§ 1. Mr. Robert Hicks
To ask the Secretary of State for Foreign and Commonwealth Affairs what is the latest position concerning the establishment of a middle east conference; and if he will make a statement.
§ The Secretary of State for Foreign and Commonwealth Affairs (Mr. Douglas Hurd)
The United States Secretary of State is continuing his attempts to secure the agreement of all parties to the convening of a peace conference. He has our full support.
§ Mr. Hicks
While acknowledging the error of judgment made by the leadership of the Palestine Liberation Organisation during the recent Gulf crisis, may I ask my right hon. Friend whether he agrees that the problems associated with the Palestinian people remain and, indeed, that their solving is central to obtaining any middle east settlement? Is not it about time that the international community, including the Americans and the Israelis, gave them some positive encouragement to act in a positive way?
§ Mr. Hurd
I believe that Mr. Baker's initiative is very much in the interests of the Palestinians. I agree with my hon. Friend that the PLO cannot be ignored because it 976 made a grievious mistake in the Gulf war, but it can help by supporting the Palestinian leadership in the occupied territories and by re-emphasising its National Council strategy of 1988 on a negotiated settlement with Israel.
§ Mr. Strang
Since later today the United Nations Security Council will consider another aspect of the aftermath of the Gulf war—what proportion of future Iraqi oil revenues will be used for the rehabilitation of Kuwait—do the British Government support the proposition that 30 per cent. of those revenues should be used for that purpose or would they, like the United States Administration, prefer the figure to be increased? In any case, the sooner a settlement is reached the better, regardless of whether the figure is 30 or 50 per cent.
§ Sir Dennis Walters
With regard to the middle east peace process, as the weeks and months go by and no advance is made on the Baker initiative, does my right hon. Friend agree that the time has come for a more vigorous approach to be adopted, or are we going to accept that Mr. Shamir has the right to veto any progress towards peace while continuing to defy international law and the United Nations resolutions and that, therefore, double standards apply in the middle east and will be tolerated?
§ Mr. Hurd
The present position is that President Bush is waiting for a reply from several middle eastern leaders to letters that he sent after Mr. Baker's latest visit, setting out the areas of agreement and disagreement. There has been some progress, as my hon. Friend will know, but it is not decisive. I believe that an initiative backed and led by the United States is essential if there is to be progress towards peace and we should continue to support it as long as there is life in it. I believe that there still is.
§ Mr. Kaufman
With regard to two of the potential participants in any middle eastern peace conference, will the right hon. Gentleman tell the Kuwaiti Government that those of us who were most determined that Kuwait should be liberated are among the most saddened and worried by the capital sentences being passed in Kuwait and by the capital trials taking place there? Will he ask the Kuwaiti Government to abandon them?

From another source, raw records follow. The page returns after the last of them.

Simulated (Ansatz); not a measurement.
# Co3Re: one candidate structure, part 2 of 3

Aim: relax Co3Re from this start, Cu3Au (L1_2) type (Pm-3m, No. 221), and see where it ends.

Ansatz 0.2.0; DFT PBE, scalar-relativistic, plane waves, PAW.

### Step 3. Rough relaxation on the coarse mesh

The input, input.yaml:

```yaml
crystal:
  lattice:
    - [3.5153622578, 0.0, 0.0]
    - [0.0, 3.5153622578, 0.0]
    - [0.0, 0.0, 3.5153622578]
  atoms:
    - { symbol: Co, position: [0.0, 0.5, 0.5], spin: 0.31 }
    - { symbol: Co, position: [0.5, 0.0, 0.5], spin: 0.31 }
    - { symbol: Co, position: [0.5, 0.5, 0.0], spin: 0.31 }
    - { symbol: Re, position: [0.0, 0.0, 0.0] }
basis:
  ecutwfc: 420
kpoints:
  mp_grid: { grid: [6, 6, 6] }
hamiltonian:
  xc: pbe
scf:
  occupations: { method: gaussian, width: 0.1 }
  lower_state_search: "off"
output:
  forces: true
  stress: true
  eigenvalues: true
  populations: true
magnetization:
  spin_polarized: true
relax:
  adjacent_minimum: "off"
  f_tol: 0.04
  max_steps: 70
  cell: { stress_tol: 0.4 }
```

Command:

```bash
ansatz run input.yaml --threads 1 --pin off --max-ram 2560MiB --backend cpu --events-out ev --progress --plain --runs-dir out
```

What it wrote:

Will the right hon. Gentleman tell the Israeli Government that those of us who feel the warmest and closest feelings for Israel are those who feel most strongly that the continued building of settlements in the occupied territories is probably the greatest single obstacle to peace?
§ Mr. Hurd
I share the right hon. Gentleman's concern about the trials and sentences in Kuwait. As I understand it, the emir has not confirmed the sentences. Our views are known to him and he will read what the right hon. Gentleman has said. I also agree with what he said about the settlements. As we, our European partners and the American Secretary of State have made clear, there is no doubt that the continued policy of establishing settlements is one of the major obstacles to any sensible peace process.